Author's Note: Alright. Here is the last chapter of If You Really Knew Me. The teacher isn't really saying this. It's just an essay I wrote.
Sitting there, with your glazed eyes and blank expression.
I don't know what brought you here, or what made you decide on reading this little story of mine.
In truth, I don't know anything about you.
I don't know what you look like, where you're from, what your name is, or why you feel the need to read this.
So I won't be able to judge you.
I won't be able to take anything away from you; I won't be able to tell you anything that can make you feel insecure; I won't be able to take in the faults in your life and I won't be able to use those faults against you. I have no idea who you are.

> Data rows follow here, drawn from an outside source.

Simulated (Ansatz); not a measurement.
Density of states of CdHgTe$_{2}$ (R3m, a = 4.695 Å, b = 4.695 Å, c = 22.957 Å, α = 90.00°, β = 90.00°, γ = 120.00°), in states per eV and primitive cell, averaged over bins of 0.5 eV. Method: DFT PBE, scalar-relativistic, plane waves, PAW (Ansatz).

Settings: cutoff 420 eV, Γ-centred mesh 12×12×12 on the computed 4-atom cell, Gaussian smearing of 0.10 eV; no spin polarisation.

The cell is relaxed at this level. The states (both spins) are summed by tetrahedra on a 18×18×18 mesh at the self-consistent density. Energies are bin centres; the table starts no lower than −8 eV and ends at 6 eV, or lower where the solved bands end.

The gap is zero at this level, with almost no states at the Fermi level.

But I know there's something about you that you don't like.
One of you might think that you're fat.
One of you might think that you're ugly.
One of you might think that you're stupid.
One of you might think that you're alone.
One of you might think that you aren't loved.
Well, whoever you are, I'm proud of you. I want you to know that you're beautiful and amazing and you deserve the best in life.
All of us here, present on this human earth, have insecurities and things we'd like to change or alter in our lives, like in our appearances or in our mannerisms that aren't so charming to the modern day society. Some of us would rather be someone else all together instead of who we are at the present.
Everyday, we are battered with judgement from those who look at us and make negative opinions on who we are.
Everyday, we are reminded of what we don't like in ourselves until we reach the point of wanting to erase that one small thing completely.
Everyday, there are people out there who tell us that we aren't good enough until we reach the point of being atelphobic.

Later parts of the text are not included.